Occasionally I run across interesting stories that have nothing to do with oil and gas, and I am somewhat of a Texas history buff. I came across this story in the most recent issue of the Journal of the Texas Supreme Court Historical Society. My summary below is from the articles by John Browning, its Editor in Chief, and John Moretta, author of “William Pitt Ballinger: Texas Lawyer, Southern Statesman, 1825-1888” (Tex. State Hist. Ass’n 2000), and from Jason A. Gillmer, “Lawyers and Slaves: A Remarkable Case of Representation for the Antebellum South, published in the University of Miami Race & Social Justice Law Review.
David Webster was a prominent citizen of Galveston in the years after Texas joined the union, accumulating substantial real estate holdings across the new state, including some 5,000 acres across East Texas. He never married, and he was a slave owner. Betsy, one of the slaves he first purchased when he lived as a young man in Mobile, Alabama, became his lifelong companion.

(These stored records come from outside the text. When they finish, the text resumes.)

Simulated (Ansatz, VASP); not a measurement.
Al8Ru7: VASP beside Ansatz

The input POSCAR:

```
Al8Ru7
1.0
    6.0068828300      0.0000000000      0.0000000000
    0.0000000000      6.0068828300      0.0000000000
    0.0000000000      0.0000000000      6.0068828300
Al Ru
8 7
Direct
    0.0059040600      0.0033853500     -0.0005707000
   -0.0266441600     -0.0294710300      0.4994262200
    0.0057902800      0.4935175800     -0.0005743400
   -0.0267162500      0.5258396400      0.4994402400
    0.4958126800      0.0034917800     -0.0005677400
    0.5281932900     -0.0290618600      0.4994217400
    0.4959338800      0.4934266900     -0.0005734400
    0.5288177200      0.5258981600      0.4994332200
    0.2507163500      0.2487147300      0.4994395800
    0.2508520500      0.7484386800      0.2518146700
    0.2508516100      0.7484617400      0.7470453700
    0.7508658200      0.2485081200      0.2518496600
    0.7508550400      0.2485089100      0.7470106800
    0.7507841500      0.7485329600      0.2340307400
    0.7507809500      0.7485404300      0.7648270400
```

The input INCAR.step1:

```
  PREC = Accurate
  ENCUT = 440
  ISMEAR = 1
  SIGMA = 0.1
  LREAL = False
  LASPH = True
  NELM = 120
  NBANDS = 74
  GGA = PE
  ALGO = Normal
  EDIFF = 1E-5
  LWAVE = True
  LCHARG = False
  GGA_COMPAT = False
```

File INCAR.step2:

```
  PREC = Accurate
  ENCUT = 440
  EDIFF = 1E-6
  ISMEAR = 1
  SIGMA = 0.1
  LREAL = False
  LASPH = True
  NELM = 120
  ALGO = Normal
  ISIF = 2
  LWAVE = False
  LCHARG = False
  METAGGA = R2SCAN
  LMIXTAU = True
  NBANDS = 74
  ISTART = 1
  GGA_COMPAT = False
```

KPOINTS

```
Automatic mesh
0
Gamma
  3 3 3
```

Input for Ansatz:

By 1840 David had moved to Florida and was listed in the census as owning 84 slaves. But he then lost most of his investments, including all of his slaves except Betsy, and in 1846 he moved with her to Galveston. David’s relationship with Betsy was described as “of the most intimate character.” David was an extraordinary character; he played the guitar and lute, was a ship’s carpenter in his early life, and was a leading Galveston businessman, a city then one of the most populous in the state and a growing seaport.